Found out from @gardendujour that you can dye pink hydrangea's blue with coffee grounds and not have it negatively effect the wildlife, has anyone else tried this? If it actually works I'd love to try it out in my garden.

by GeordieGoals

5 Comments

  1. Some hydrangea varieties will produce blue or purple flowers when grown in acidic soil, and pink or red flowers on alkaline soils. Adding coffee grinds to your soil will increase the acidity, so there’s a chance the flowers will turn blue. You’re not dyeing the flowers – they’re just responding to soil conditions.

  2. Hilltoptree

    Yes it works.
    For me it didn’t kill the hydrangea even if you put a lot in. (I am talking about 2-3cm deep covering the surface in a 40cm dia pot).

    So i had run a little lack of control test this year.

    I had only one pot without coffee grounds.

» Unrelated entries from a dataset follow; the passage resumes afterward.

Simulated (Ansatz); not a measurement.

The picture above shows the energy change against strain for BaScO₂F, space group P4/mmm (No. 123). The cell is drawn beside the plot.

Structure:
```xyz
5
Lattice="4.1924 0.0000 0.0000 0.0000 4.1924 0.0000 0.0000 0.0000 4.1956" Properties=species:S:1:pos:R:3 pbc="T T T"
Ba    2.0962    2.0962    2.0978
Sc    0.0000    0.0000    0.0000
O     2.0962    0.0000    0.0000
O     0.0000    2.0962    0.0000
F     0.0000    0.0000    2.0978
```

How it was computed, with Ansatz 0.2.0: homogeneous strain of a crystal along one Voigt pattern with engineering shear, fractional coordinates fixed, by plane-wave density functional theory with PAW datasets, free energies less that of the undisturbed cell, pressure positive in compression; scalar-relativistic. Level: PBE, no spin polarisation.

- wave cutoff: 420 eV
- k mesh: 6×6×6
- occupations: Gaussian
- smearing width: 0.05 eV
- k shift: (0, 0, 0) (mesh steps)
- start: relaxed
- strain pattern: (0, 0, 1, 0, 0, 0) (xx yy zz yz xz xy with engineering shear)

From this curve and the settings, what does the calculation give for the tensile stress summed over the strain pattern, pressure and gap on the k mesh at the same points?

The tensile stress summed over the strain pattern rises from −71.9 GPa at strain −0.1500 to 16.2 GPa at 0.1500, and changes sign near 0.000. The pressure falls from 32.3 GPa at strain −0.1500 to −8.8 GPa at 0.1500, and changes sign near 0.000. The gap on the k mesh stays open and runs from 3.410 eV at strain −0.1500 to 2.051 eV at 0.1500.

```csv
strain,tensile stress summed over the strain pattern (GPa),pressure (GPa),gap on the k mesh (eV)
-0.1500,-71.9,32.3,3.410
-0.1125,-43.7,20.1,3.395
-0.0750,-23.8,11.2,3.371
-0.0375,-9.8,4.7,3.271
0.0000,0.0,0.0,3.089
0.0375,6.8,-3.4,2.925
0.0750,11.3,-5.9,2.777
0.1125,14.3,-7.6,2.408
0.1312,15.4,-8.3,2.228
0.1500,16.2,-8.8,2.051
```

    But they all got the acid treatment.

    Different pots get a weekly equal spoon of Citric acid (because it was cheap) and Aluminium sulphate (More
    Expensive).

    So the results was

    aluminium sulphate+coffee the blue was more intense. Almost too blue.

    Citric acid +coffee gave blue but some seems to be pale.

    Citric acid+ zero coffee grounds and got pink.

    I also insomniac read a journal paper explain the chemistry/physics of it…it’s the acidic environment triggering something allowing the aluminium ions already naturally in the flower turning on the blue switch.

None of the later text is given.